Generally hedge funds do not change their behaviors or adopt new technology. Instead when they get old fashioned they just stop doing well but otherwise keep doing what they did before.
I’m sure funds like Viking will have cute internal tools for marketing purposes to LPs. These are really valuable initiatives but are not substantial changes to investment process. The process by which technological innovation is performed theatrically is a separate process imo. I do think this type of adoption will be very strong but this is not the same as getting rid of analysts.
agree and disagree on some points. HF Analysts will never become extinct. Firms will, however, be able to do more with less. So there will be gradual reduction in the number of seats available. The "analyst" will not be completely replaced, but there will certainly be people that are displaced and breaking into to a HF seat will be much more difficult (i.e., what used to take 2 analyst time to complete can now be done by 1). HFs, on average, are more rationale than you give them credit for. Those that fail to integrate AI will be less efficient and eventually at disadvantage. HF industry is Darwinian in that those underperform or become obsolete die off, while new firms are born. What slows this process is that capital allocations are relational at times causing semi-inefficiency. Large firms that were early to integrate AI will continue to persist. if a PM can operate at 75% analyst headcount by leveraging AI efficiently with no degradation to work output/quality, you think that the PM would maintain his current analyst headcount bc of the symbolic nature that the "analyst" represents? That's money directly out of his pocket.
HFs are still in early stages of courting AI - displacement of some of our peers will occur through by less hiring after attrition as PMs/firms continue to get more comfortable with capabilities and quality of output AI yields. I think you are discounting how rapidly it is advancing.
agreed.
I imagine a more top-heavy personnelle model once AI can model, etc.
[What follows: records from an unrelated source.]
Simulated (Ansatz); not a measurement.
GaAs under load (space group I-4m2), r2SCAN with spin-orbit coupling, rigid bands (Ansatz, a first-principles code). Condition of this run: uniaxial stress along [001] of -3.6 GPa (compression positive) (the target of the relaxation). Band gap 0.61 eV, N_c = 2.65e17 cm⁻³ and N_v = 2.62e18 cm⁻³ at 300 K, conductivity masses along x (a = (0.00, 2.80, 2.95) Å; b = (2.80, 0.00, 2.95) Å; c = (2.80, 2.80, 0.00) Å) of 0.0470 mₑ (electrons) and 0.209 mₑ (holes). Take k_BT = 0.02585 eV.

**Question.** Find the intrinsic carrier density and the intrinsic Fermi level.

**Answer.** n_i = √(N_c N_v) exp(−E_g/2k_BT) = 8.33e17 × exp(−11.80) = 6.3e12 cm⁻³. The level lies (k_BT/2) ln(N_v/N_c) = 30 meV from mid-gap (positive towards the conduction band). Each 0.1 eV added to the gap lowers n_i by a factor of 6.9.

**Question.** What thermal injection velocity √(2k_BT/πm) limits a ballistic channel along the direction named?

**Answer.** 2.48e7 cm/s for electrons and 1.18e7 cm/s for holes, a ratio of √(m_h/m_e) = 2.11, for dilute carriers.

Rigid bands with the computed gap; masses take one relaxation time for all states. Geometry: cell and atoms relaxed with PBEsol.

hedge funds have been underperforming the market for the last two decades. you can look at any list of the top 100 hedge funds and find that nearly all of the best performing firms still underperform the index. i agree and disagree that it is darwinian. making a lot of money at a hedge fund is not darwinian. all you need is for an allocator to give you money. when funds underperform there is no statistic you can point to to know for sure the underperformance will persist, so there are a lot of vicissitudes that keep people in the game. moreover, hedge funds reduce correlation for their clients. so long as they are unique it's ok for them to perform poorly. the most important traits are handsome, pedigree, good at talking -- this sort of performing arts is the type of performance that matters most. (there are other valuable traits, like data manipulation, that are very valuable as well. for example, if you earn excess returns on a small capital base you can continue to point to an impressive-seeming statistic of your annualized return since inception. this trick as well as the general fantasy of the "lone genius" is enough to keep an entire industry afloat).
if you mean that alpha is darwinian you are absolutely right though. but darwinian evolution is slow. it takes a long time for a species to go extinct. ai has already been replacing hedge funds for the last two decades, but the hedge fund is resistant to this and has produced a select number of new models that are insulated against this competition (like global equities at citadel). there are plenty of funds that earn massive amounts of alpha, but they are just not hedge funds. that part of the industry is hidden because it does not advertise, raise outside money, or brag. there are operating businesses that earn high enough ROIC that they don't need to raise debt or equity, because doing so would be dilutive. similarly, there are investment firms that simply don't take outside investors becuase they are just too profitable to do so. the ONLY case where one of these entities has felt a reason to brag was RenTech. RenTech had some strategies that did not work but there was an opportunity to create a hedge fund product around selling such strategies to silly allocators. as a result, it was worth it for them to advertise the performance of their Medallion Fund. it is a privilege to simply be in a room with RenTech if you are an allocator so many were undoubtedly happy to use the hedge fund product to "reduce correlation" simply because it looks good to invest behind the same firm that created Medallion.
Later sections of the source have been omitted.